Malaysia is one of the major destinations for Rohingya Muslims who have faced state-sponsored brutality in the western state of Rakhine in recent months.
Some 800,000 Rohingyas are deprived of citizenship rights due to the policy of discrimination that has denied them the right of citizenship and made them vulnerable to acts of violence and persecution, expulsion, and displacement.
The Myanmar government has so far refused to extricate the stateless Rohingyas in Rakhine from their citizenship limbo, despite international pressure to give them a legal status.
“We are forced to flee Rakhine to anywhere else, there is no food there, we cannot get food, we cannot go out, we cannot go to work, but the military and police still come and arrest people and then they go missing,” Salim Noorulhaq, a Rohingya Muslim refugee in Malaysia told a Press TV correspondent on Thursday.

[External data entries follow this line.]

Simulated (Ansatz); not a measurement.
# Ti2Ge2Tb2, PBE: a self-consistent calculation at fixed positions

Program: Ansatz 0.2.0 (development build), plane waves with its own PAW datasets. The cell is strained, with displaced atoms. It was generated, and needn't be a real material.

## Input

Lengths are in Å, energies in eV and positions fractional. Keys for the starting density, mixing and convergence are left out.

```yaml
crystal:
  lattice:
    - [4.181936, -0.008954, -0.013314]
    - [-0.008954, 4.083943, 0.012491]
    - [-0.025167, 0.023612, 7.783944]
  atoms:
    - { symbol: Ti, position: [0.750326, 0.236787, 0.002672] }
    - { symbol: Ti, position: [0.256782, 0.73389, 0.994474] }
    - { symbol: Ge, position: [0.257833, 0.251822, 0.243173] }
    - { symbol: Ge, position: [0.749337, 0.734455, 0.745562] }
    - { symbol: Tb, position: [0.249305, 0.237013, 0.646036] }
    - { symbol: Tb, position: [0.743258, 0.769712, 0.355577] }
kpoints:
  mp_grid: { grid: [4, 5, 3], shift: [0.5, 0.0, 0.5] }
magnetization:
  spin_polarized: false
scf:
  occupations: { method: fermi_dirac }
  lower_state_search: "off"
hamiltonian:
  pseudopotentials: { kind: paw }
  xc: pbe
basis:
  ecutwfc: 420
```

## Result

Rohingya Muslims have faced torture, neglect, and repression in Myanmar since it achieved independence in 1948.
On December 24, 2012, the United Nations General Assembly issued a resolution expressing concern over the persecution of Muslims in Myanmar. The UN resolution called on the Myanmar government to “to protect all their (Muslims’) human rights, including their right to a nationality.”
The resolution also strongly condemned “the ongoing systematic violations of human rights and fundamental freedoms” in Myanmar.
Hundreds of Rohingyas are believed to have been killed and thousands displaced in recent attacks by Buddhist extremists.
Buddhist extremists frequently attack Rohingyas and have set fire to their homes in several villages in Rakhine. Myanmar Army forces allegedly provided the extremist Buddhists containers of petrol for torching the houses of Muslim villagers, who are then forced to flee.
Rohingyas are said to be Muslim descendants of Persian, Turkish, Bengali, and Pathan origin, who migrated to Myanmar as early as the eighth century.